A rotary output end of the flexible shaft assembly 16 may be coupled to a rotary input of a progressive cavity pump (PCP) 18 of types well known in the art for wellbore fluid pumping. In the embodiment shown in FIG. 2, a fluid discharge of the PCP 18 may be disposed proximate the axial end of the PCP 18 coupled to the flexible shaft assembly 16. A fluid intake end of the PCP 18 may be disposed proximate the opposite longitudinal end of the PCP 18 as that from the connection to the flexible shaft assembly 16.
A fluid intake (18A in FIG. 5) of the PCP 18 may be coupled to an axially elongated intake sub 20. The axially elongated intake sub 20 will be described in more detail below with reference to FIGS. 4 and 5.

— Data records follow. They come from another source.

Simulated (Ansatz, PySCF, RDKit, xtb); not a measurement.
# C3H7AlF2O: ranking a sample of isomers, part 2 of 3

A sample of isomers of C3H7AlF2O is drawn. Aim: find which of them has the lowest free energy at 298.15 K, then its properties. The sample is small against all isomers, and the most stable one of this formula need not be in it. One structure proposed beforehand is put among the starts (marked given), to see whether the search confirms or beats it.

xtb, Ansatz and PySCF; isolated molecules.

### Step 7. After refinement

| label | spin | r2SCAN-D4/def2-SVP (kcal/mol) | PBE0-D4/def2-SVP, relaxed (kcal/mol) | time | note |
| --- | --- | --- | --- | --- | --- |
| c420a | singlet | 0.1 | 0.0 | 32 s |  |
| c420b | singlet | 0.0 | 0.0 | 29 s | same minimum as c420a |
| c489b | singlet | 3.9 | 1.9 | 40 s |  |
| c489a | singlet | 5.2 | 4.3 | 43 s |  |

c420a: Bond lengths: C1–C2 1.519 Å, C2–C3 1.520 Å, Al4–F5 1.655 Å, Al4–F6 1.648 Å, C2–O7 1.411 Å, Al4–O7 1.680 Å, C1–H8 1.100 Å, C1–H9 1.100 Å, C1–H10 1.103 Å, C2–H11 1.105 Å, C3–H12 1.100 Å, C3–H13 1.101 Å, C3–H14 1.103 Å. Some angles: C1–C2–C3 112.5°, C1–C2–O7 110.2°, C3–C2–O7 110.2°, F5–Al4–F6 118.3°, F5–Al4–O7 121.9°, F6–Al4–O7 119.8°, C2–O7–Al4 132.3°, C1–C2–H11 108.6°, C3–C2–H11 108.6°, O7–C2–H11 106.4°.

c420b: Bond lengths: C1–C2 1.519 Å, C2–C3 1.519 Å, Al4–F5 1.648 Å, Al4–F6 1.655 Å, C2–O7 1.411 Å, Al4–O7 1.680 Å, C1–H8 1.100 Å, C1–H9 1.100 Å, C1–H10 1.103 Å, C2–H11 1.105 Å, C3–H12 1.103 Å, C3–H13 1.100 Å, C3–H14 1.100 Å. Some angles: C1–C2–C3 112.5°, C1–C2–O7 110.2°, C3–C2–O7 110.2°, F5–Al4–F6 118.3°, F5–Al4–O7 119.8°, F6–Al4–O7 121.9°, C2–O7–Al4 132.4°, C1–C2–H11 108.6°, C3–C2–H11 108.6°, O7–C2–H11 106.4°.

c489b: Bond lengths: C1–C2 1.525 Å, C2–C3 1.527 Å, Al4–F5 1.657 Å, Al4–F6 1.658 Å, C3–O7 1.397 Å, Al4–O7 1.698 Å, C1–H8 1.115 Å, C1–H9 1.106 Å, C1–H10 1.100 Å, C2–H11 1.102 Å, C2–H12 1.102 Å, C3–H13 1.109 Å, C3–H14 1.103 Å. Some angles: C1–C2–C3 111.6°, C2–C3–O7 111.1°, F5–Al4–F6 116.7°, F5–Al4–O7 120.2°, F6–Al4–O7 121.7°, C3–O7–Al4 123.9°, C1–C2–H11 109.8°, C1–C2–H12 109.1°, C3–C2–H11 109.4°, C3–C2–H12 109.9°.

FIG. 3 shows an enlarged view of components in the top connector assembly 12. A tubing end connector 34 may make mechanical coupling to the deployment tubing 28, e.g., coiled tubing. An electrical cable 24 may be nested in the interior of a bypass tube 32 for providing electrical power to a motor (not shown) that drives the PCP (18 in FIG. 2). The bypass tube 32 may be nested in the interior of the deployment tubing 28. Fluid flow from the outlet of the PCP (18 in FIG. 2) may flow through an annulus 33 between the bypass tube 32 and the interior of the deployment tubing 28. In the event the interior of the deployment tubing 28 becomes blocked with settled solids (e.g., sand), a bypass flow path 32B may be provided in the annular space between the power cable 24 and the bypass tube 32. It is contemplated that the bypass tube 32 will extend a longitudinal distance beyond the pump system (10 in FIG. 2) discharge in a direction toward the surface end of the wellbore greater than or equal to the maximum anticipated solids fill height (approximately 50 to 100 feet). The solids fill height may be calculated from solids fraction of the fluid pumped out of the wellbore and the total volume of the interior of the deployment tubing 28 above the pump system (10 in FIG. 2).
A check valve 22 maybe provided in a flow path defined by the annulus 33, i.e., the annular space between the exterior of the bypass tube 32 and the interior of the deployment tubing 28. The check valve 22 may be opened when flow from the PCP (18 in FIG. 2) moves up the annulus 33 and may close to substantially prevent solids entrained in the wellbore fluid above the tubing end connector 34 from settling in the pump system (10 in FIG. 2). The material from which the bypass tube 32 is made may be any suitable conduit material for use in a wellbore and the type of material used for the bypass tube 32 is not a limit on the scope of the present disclosure.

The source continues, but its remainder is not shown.